1. They Use an “F-Mount”
Nikon and Pentax are the only manufacturers of single lens reflex film cameras that kept their lens mount intact when autofocus technology was introduced. This allowed Nikon users to hold on to their lenses, even as metering, aperture, and autofocus requirements changed. Nikkor lenses, the Nikon-specific lens brand, use an F-mount alongside Zeiss, Vivitar, and Tamron lenses, among others. Nikon, however, introduced the F-mount with its Nikon F camera in 1959. There are more F-mount lenses than other type, with more than 400 selections.
2. Lens Functions are Controlled by Turning Counterclockwise
F-mount lenses, unlike other types of lenses, lock and unlock when they are turned counterclockwise rather than clockwise. The same goes for the zoom, aperture, and focus controls, which can be confusing if you’re moving to Nikon from Canon—both Pentax and Sony lenses turn counterclockwise as well. In 1959, Nikon made this decision so that customers who had become accustomed to their “Nikon S” series would be able to more easily make the switch.
3. Nikkor Lenses Are Multilayered
Nikon is the only lens manufacturer to provide multilayered lenses, which help to reduce flare and lens-fog to a minimum. The multilayered process is called Nikon Super Integrated Coating, and in addition to reducing lens flare also helps to maintain color integrity by minimizing reflection. This is especially important in a zoom lens, when the image itself is photographed from such a long distance. Nikon applies a different number of these multiple layers to each of its Nikkor lenses, depending on the need of that specific model. When Nikon developed their NSR-series, they also developed an another antireflective coating for lenses known as the Nano Crystal Coat, used particularly for wide-angle lenses.
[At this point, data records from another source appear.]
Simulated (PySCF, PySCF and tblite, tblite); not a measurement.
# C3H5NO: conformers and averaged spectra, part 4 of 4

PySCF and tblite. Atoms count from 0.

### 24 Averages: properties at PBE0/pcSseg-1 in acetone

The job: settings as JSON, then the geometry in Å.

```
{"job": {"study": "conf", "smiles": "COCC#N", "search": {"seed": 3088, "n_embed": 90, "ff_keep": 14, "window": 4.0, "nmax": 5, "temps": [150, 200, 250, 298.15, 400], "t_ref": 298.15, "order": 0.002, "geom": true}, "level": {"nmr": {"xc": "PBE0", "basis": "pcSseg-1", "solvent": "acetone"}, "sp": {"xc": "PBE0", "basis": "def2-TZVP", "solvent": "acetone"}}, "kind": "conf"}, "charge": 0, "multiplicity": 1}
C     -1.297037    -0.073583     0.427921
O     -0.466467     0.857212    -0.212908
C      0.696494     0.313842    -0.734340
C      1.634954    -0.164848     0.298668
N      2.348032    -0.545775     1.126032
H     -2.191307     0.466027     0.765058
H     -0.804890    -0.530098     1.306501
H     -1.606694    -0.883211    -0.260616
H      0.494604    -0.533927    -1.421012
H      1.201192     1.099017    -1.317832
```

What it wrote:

4. Nikon Lenses Have Special Focusing Capabilities
Nikon invented the Close-Range Correction (CRC) system for focusing, which allows for super close focusing range. Using CRC, lens elements are arranged in groups which move independently to focus even in very tight situations. Nikon lenses also have an internal focus function, which allows the lens to focus without changing its size. This results in lighter lenses than competitors, but also for closer-focusing as well. Internal focusing is featured most telephoto Nikkor lenses and some zoom models; CRC function is available in Micro, wide-angle, fisheye, and some medium telephoto Nikkor lenses.
5. Many Nikkor Lenses Have Special Features
Just like camera bodies, lenses oftentimes boast special features for ease of imaging and creative control. One of these is Vibration Reduction, which, in Nikon-sponsored tests, was found to reduce image blur and allow the photographer to shoot three f-stops up from where he would have been able to produce a steady image from a competitor lens. Ultimately, Vibration Reduction allows for photographers to shoot in lower-light situations than he would otherwise have been able to. Other such features are M/A mode and A/M mode. M/A mode allows the photographer to switch between automatic and manual focusing modes without lag, even if autofocus remains on. A/M mode allows for autofocus to remain the priority to help prevent unintended toggling between the two functions.